If the Reserve Bank of India’s (RBI) draft norms on loan restructuring are finalised, public sector lenders that hold a major share in restructured loans would be the most hit.
As of March 2012, public sector lenders had 5.73 per cent restructured advances to gross advances, compared to 1.61 per cent for private sector banks and 0.22 per cent for foreign banks. The impact on the banks’ profitability could be as high as Rs 15,000 crore over the next two years, according to a report by rating agency CRISIL. Banks would be required to provide this amount towards increase in provisioning for restructured assets, which would lower their profitability of the banks by seven per cent, it added.
According to a Bank of America-Merrill Lynch report, Punjab National Bank, Indian Bank and Oriental Bank of Commerce would be the most impacted, as they have the highest proportion of restructured portfolio of close to 10 per cent. PNB’s and OBC’s restructured portfolio was 9.6 and 9.5 per cent, respectively, as of the third quarter. Indian Bank’s was 10.9 per cent in the September quarter.
In recent years, banks took to large scale restructuring to avoid non-performing asset (NPA) classification. Earlier, restructured advances used to attract two per cent provisioning, which RBI increased to 2.75 per cent during the second quarterly monetary policy review.
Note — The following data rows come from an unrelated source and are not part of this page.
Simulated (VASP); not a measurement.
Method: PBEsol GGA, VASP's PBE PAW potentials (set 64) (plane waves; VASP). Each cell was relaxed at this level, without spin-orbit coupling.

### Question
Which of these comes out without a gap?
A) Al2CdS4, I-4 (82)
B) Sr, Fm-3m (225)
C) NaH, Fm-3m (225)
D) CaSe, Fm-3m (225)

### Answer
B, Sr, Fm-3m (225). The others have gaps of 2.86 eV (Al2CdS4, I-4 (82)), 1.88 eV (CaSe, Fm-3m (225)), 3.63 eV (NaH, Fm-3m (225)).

Now, RBI has proposed that from the next financial year, restructuring would attract a provisioning of five per cent. For the already-restructured accounts, it would be done in phases over two years.
After 2015, all the restructured advances would be classified as non-performing and would attract applicable provisioning, which is much higher than that for restructured accounts, RBI has proposed.
According to another rating agency, Icra, this would lead to gross NPA numbers in the banking system. However, restructured advances are likely to come down, limiting the incremental impact of the new asset classification on the credit profiles of banks. There could be a steep increase in the reported NPA numbers for FY16.
According to the Bank of America-Merrill Lynch report, high provision coverage ratio for lenders such as Bank of Baroda and Union Bank of India will cushion them against the impact of the proposed guidelines.
Bankers have already started snubbing the new guidelines. Shiva Kumar, managing director of State Bank of Bikaner and Jaipur, said, “Increasing provisioning is ok, but declaring those (restructured accounts) as NPA may not be the right idea.” Certain accounts face challenging times and they should be given the opportunity to come out of it, he added.
Bank stocks didn’t react adversely to RBI’s draft guidelines as the BSE Bankex closed just 0.79 per cent down at 14,465 on Friday, while the benchmark Sensex also closed 0.57 per cent down at 19,781.
Analysts are positive on the banking stocks, despite expected negative impact of the guidelines on the banks. Vaibhav Agrawal, vice-president, research, Angel Broking said, “It was expected that restructuring provisioning would be increased over a period of time. So it didn’t came as a surprise and asset quality of PSBs is now stabilising.”